If Woods stays away from the tour for all or a substantial part of 2010, TV ratings will suffer, which in turn will damage Finchem's ability to negotiate rights deals at the levels that he—and the tour's well-compensated players—have grown accustomed to in the Tiger Era. And likely the biggest losers in the whole debacle will be the local nonprofits to which the tour donates tens of millions of dollars each year. (Woods' own foundation, which has already lost millions from lower Chevron World Challenge proceeds and the just-canceled 2010 Tiger Jam in Las Vegas, is at the top of this list.)

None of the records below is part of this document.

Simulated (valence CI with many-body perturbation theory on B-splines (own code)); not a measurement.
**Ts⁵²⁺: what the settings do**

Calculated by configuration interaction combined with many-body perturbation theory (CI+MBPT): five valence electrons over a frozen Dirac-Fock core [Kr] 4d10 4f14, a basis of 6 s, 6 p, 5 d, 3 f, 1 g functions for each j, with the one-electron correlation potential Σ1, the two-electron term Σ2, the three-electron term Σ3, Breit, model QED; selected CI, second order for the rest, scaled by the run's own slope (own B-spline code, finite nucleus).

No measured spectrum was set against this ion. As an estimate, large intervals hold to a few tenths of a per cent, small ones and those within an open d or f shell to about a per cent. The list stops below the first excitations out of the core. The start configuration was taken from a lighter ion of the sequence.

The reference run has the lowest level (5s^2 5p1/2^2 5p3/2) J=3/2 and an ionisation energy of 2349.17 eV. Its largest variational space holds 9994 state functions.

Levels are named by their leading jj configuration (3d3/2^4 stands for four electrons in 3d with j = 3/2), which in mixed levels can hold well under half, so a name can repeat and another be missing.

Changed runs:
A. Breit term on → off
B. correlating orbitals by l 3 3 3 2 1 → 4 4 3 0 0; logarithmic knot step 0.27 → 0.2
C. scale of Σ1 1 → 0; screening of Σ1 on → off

5. New Meadowlands Stadium Opens
Although it's scheduled to open in April with a regional lacrosse tournament and host Bon Jovi for a handful of nights in May, as was similar with the new Cowboys Stadium, the sports world won't really recognize the new $1.4 billion facility until it fields the Giants and Jets for their respective home openers in September.
The new stadium, a 50-50 partnership between the two NFL franchises administered by the New Meadowlands Stadium Co., is bidding to host the Super Bowl in 2014 after the NFL approved the holding company's application to bid (bucking the league's normal requirement that a Super Bowl host facility guarantee a climate of at least 50 degrees). The winning bid will be announced in May.
4. I'll Have a Pro Bowl-Super Bowl Combo, Please
For the first time on Jan. 31, the NFL is serving up a one-two punch of Pro Bowl and Super Bowl in the same facility, with the Pro Bowl serving as the warm-up act in Dolphins Stadium to Super Bowl XLIV a week later, instead of the low-rated Hawaiian dessert it normally is.
Will bridging the NFL playoffs and the Super Bowl bring more viewers to the Pro Bowl than it normally receives? Will the game be an uncharacteristic sellout? Will the bookend events prove more of an economic boon to the region than ever before, even though Miami is celebrating its record 10th Super Bowl? (South Florida Super Bowl Host Committee Chairman Rodney Barreto estimates the economic impact on the region at $450 million.) Or will the Pro Bowl move be a failed experiment that will guarantee the event remains in Honolulu not just in 2011 as scheduled, but beyond? We'll get a sense of it on Feb. 9, when final Nielsen ratings are released.
3. Vancouver Winter Olympic Games
Less than a week after Super Bowl XLIV, 5,500 athletes from more than 80 countries will descend on Vancouver for the Winter Olympics. Total cost of the Games is $1.76 billion, up from $1.58 billion for the 2006 Games in Turin, Italy.
The Vancouver Organizing Committee received more than $345 million in requests for tickets to the Games in sales Phase One alone; Canadians requested about four and a half times the value of tickets as the first phase of ticketing ($75 million) for the Salt Lake City 2002 Olympic Winter Games, the most recent Olympics held in North America.
Then again, we didn't have Stephen Colbert and the support of Colbert Nation in those days.
NBC Universal also reports it expects to lose about $200 million on the Vancouver Olympic Games. The network likely would have posted an operating profit in 2010 if not for poor Olympic ad sales.
2. American Needle Lawsuit
What started as a simple case of licensing rights is heading to the Supreme Court. American Needle v. National Football League could lead to sweeping changes in pro sports. At the center of the debate is whether the NFL is a single entity or a group of 32 separate businesses.
The case began in December 2004 when American Needle filed an antitrust suit against the NFL, claiming that the league was using its monopoly powers illegally to deprive the company of its share of the market for headgear bearing logos of NFL teams. The NFL won; American Needle then filed a request for review to the U.S. Supreme Court, in response to which the NFL asked for "total immunity from all forms of antitrust scrutiny"…that would then also apply to MLB, the NBA, and the NHL.
A Supreme Court decision is expected in spring or early summer 2010.
1. World Cup South Africa
No sporting event captivates the globe quite like soccer's World Cup. Beginning June 11, the 2010 FIFA World Cup in South Africa will mark the first time that the tournament is hosted by an African nation. Total prize money is $420 million, with the winning country pocketing $30 million.
It will be interesting to observe how ESPN covers the world's biggest sporting event halfway across the globe, and whether the U.S. team's success, or failure, will continue to further the popularity of the sport in this country.